TEHRAN: Iran’s supreme leader said on Tuesday it is a "religious duty" for people to vote in this week’s general election and strengthen the Islamic republic against the "propaganda" of its enemies.

"Participating in elections and voting... is a religious duty, not just a national or revolutionary duty," Ayatollah Ali Khamenei said in a speech, parts of which were aired on state television. "Elections nullify many of the vicious plots the Americans have in their minds and Zionists have in their hearts against the country," he said, referring to US ally Israel.

Iranians are set to elect a new parliament on Friday, with conservatives expected to make a resurgence. Observers expect a low turnout as many reformist and moderate candidates have been barred from running by the Guardian Council.

The council, made up of six clerics appointed by the supreme leader and six lawyers selected by the judiciary, disqualified more than half of the 14,444 hopefuls. The move threatens the thin majority of President Hassan Rouhani’s alliance in parliament.

Friday’s election comes after months of domestic turmoil and steeply escalating tensions between Iran and its arch enemy the United States. In November, nationwide demonstrations over petrol price hikes turned violent before being crushed in a deadly crackdown.

Tensions with Washington have risen since 2018 when US President Donald Trump withdrew from a landmark nuclear agreement and reimposed crippling sanctions. But they have never come as close to a direct confrontation as in the past seven months, when it has happened twice, most recently after the US killed prominent Iranian general Qasem Soleimani on January 3.

Iran hit back on January 8 by firing a barrage of missiles at US troops in Iraq. It had been on high alert for US retaliation that day when they shot down a Ukrainian airliner in Tehran, killing all 176 people on board.

The downing of the Boeing 737, which the armed forces later admitted was accidental, sparked more protests that turned political. Khamenei said the election would show that Iran’s enemies had failed to divide the nation.

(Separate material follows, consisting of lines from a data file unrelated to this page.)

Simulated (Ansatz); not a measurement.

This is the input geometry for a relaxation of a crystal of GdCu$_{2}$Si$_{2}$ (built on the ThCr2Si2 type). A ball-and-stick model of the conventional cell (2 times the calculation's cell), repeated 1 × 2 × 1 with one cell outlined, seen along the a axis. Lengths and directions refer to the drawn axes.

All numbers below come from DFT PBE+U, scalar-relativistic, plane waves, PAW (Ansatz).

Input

"Watch how the people favour the election despite the enemies’ insistence on distancing the people from the system," the supreme leader said.Khamenei said the “first-class idiots in the US are once again lining up to say some nonsense about” Iran.

“Partially, what they say is to affect the [turnout in the] elections... to make people despair of the ballot box,” he said.“The nonsense they speak is also partially to make up for their ineffectiveness,” he added, referring to how the regional tide had turned against America after the assassination of General Soleimani.

“The Americans wanted our dear martyr (General Soleimani), who had a very deep impact on the region, to be taken out so that they could prevail. Things turned out the opposite way.”Brian Hook, who has been the US’s so-called special representative for Iran, claimed on January 17 that the Iranians would “have little to say” in the elections, which he called a “sham.” Last week, American news and opinion website The Daily Beast reported that Hook held meetings with an associate of the anti-Iran terrorist Mujahedin-e Khalq Organisation (MKO) in September 2019 and January this year, before and after General Soleimani’s assassination.

He said the US did all in its power — in military, political, security, economic, cultural, and media terms — over the past 40 years to topple the Iranian establishment. Not only did America fail in those attempts, the Leader said, but it also saw the Iranian establishment grow “a thousand times” stronger.He said the US was the most indebted country in the world — with 22 trillion dollars in national debt — and was merely making itself up to look good.